Original topic: modify column执行时间过长

| username: Holland

[TiDB Usage Environment] Production Environment
[TiDB Version] v6.5.1
[Reproduction Path] Operations performed that led to the issue
Modified the length of a field in this table
[Encountered Issue: Problem Phenomenon and Impact]
Execution time is too long, and the ROW_COUNT in ddl jobs is much larger than the Row_count in STATS_META.
Table health is 95
[Resource Configuration] Go to TiDB Dashboard - Cluster Info - Hosts and take a screenshot of this page

[Attachment: Screenshot/Log/Monitoring]

| username: Fly-bird | Original post link

Is the data volume large?

| username: Holland | Original post link

More than 2.6 billion rows

| username: h5n1 | Original post link

What kind of modify operation are you doing that requires data backfill? This is causing it to be slow.

| username: Holland | Original post link

Modify the length of a field.

| username: 像风一样的男子 | Original post link

This is slow, estimated to take about ten hours, just have to wait.

| username: Holland | Original post link

It has already been running for more than 60 hours, and why is the row count in show ddl jobs much larger than the actual row count?

| username: 像风一样的男子 | Original post link

The table statistics are inaccurate. Run analyze on the table after the DDL is completed.

| username: Holland | Original post link

Okay, for now, we still have to wait, right?

| username: Holland | Original post link

select count(*) is also more than 2.6 billion, the statistical information should be accurate, right?
Enterprise WeChat Screenshot_bba6dba5-4cfd-4708-8a88-ae3676e6eb24

| username: hey-hoho | Original post link

Please send the SQL for the modification.

| username: Kongdom | Original post link

Could it be that records were inserted in the meantime? After all, it has been running for over 60 hours.

| username: TiDBer_小阿飞 | Original post link

The ROW_COUNT() function returns the number of rows affected by the last executed SQL statement. The execution logic of the ROW_COUNT() function is as follows:

  • If the last statement was a DDL statement, the ROW_COUNT() function will return 0. For example, CREATE TABLE, DROP TABLE, etc.
  • If the last statement was an UPDATE, INSERT, DELETE, ALTER TABLE, or LOAD DATA statement, the ROW_COUNT() function will return the number of affected rows.
  • If the last statement was a SELECT statement that returns a result set, the ROW_COUNT() function will return -1.
  • If the last statement was not a SELECT statement that returns a result set, the ROW_COUNT() function will return the number of affected rows. For example: SELECT * FROM t1 INTO OUTFILE 'file_name'.
| username: xingzhenxiang | Original post link

Since when did DDL take so long? I use TiDB, and apart from indexing, I’ve never seen anything take this long.

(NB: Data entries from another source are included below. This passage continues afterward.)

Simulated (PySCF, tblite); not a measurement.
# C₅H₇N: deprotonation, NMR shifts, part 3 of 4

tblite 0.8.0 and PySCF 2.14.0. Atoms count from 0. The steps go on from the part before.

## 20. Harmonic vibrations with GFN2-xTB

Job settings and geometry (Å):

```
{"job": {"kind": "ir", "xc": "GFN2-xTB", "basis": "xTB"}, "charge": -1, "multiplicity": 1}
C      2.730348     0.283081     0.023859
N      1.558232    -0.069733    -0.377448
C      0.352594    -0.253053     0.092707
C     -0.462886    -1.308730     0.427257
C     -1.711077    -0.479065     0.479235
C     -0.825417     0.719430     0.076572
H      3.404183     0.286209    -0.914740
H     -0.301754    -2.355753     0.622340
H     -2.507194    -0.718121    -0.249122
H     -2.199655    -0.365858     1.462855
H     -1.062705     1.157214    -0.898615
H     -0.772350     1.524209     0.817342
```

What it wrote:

| username: 路在何chu | Original post link

This is a bit unusual. We modified the fields of 1.1 billion records, and it was completed very quickly.

| username: tidb菜鸟一只 | Original post link

This backfill will generate twice the amount of data for the entire table, so with this operation, modify_column will probably result in about twice the total data volume, which is around 5.2 billion rows.

| username: Holland | Original post link

It’s been more than 5 days, and it still hasn’t finished running. There are only more than 2.6 billion rows in the table, but the current row count is over 8 billion.

| username: Holland | Original post link

ALTER TABLE xxxx_dw.xxxxx_sku
MODIFY COLUMN xxx_price decimal(16, 4) NULL DEFAULT NULL COMMENT ‘Price’ AFTER xxxx_num

| username: Kongdom | Original post link

:joy: Could it be that there is an interruption and retry in the middle, causing the line count to keep accumulating?

| username: Holland | Original post link

It shouldn’t be possible, TiDB was up 5 days ago.